During the First World War, and especially during the Second World War, Britain became much more dependent on what it could supply itself. An island is difficult to invade but easy to blockade. From 1940 onwards, Britain was more intensively cultivated than any other country, and although we still needed supplies from the convoy ships, we managed to produce the major part of the food needed for forty-odd millions of people. Since then, with the extensive use of fertilisers, technology and improved 'breeds' of plants, our ability to feed ourselves has actually increased. We have cheap food and plenty of it.

There are prices to pay for this efficiency: hedges which were planted to improve the efficiency of the land three hundred years ago, have been torn up for greater areas of land use and greater profits, so vegetables are grown intensively, often under glass or polythene. As consequences the soil becomes less stable and the land is more liable to flooding, while fruit and vegetables are cultivated so intensively that they can be almost tasteless. Russians know how tasteless are many of the imported vegetables from Western Europe; many of you return to the tomatoes you grow on your dacha land with greater enthusiasm after you have eaten a Dutch greenhouse tomato. We have the same feeling but no dachas! (However, we have small gardens and many gardeners. You can read more about them in the section on leisure.)

England has much rich fertile land, suitable for growing crops - wheat, barley, oats, rapeseed (for oil) and vegetable crops. In the meadows beside rivers we grow rich grass, suitable for cattle and for fattening sheep. Pigs and chickens are bred all over the country; fortunately, the practice of 'factory farming' where pigs and chickens are reared in tiny cages in horrifying conditions is slowly disappearing. The British have seen too many films of what such conditions mean for the animals.
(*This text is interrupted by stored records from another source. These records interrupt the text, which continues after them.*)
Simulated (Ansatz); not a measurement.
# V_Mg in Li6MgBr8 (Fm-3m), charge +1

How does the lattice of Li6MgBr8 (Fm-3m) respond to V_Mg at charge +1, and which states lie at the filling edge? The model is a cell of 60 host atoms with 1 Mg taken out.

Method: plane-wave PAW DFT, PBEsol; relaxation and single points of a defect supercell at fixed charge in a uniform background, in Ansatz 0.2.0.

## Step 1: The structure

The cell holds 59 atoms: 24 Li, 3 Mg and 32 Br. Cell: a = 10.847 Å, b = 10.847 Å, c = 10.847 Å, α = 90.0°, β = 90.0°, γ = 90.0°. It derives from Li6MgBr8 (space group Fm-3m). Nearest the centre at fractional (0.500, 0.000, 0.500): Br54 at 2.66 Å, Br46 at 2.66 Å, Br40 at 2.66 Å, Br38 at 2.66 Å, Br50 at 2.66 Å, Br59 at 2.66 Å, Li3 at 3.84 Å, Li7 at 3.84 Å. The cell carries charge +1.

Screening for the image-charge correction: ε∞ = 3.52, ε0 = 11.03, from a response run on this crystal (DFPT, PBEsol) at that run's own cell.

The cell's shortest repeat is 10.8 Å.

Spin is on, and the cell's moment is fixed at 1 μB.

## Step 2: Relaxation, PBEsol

Scotland and Wales are both hilly or mountainous countries with thin soils and not very much flat land. The climate is colder and wetter. Farmers ~ on small farms - grow oats and potatoes and sometimes cultivate the berries that grow wild in Russia, but the main agriculture is raising animals on the moors and open hillsides. Cows can find enough food in the valleys while on the higher hillsides, sheep will graze, spending all year out in the open. Unlike Russians we have millions of sheep and think of them as an essential part of our countryside - picturesque and delicious to eat!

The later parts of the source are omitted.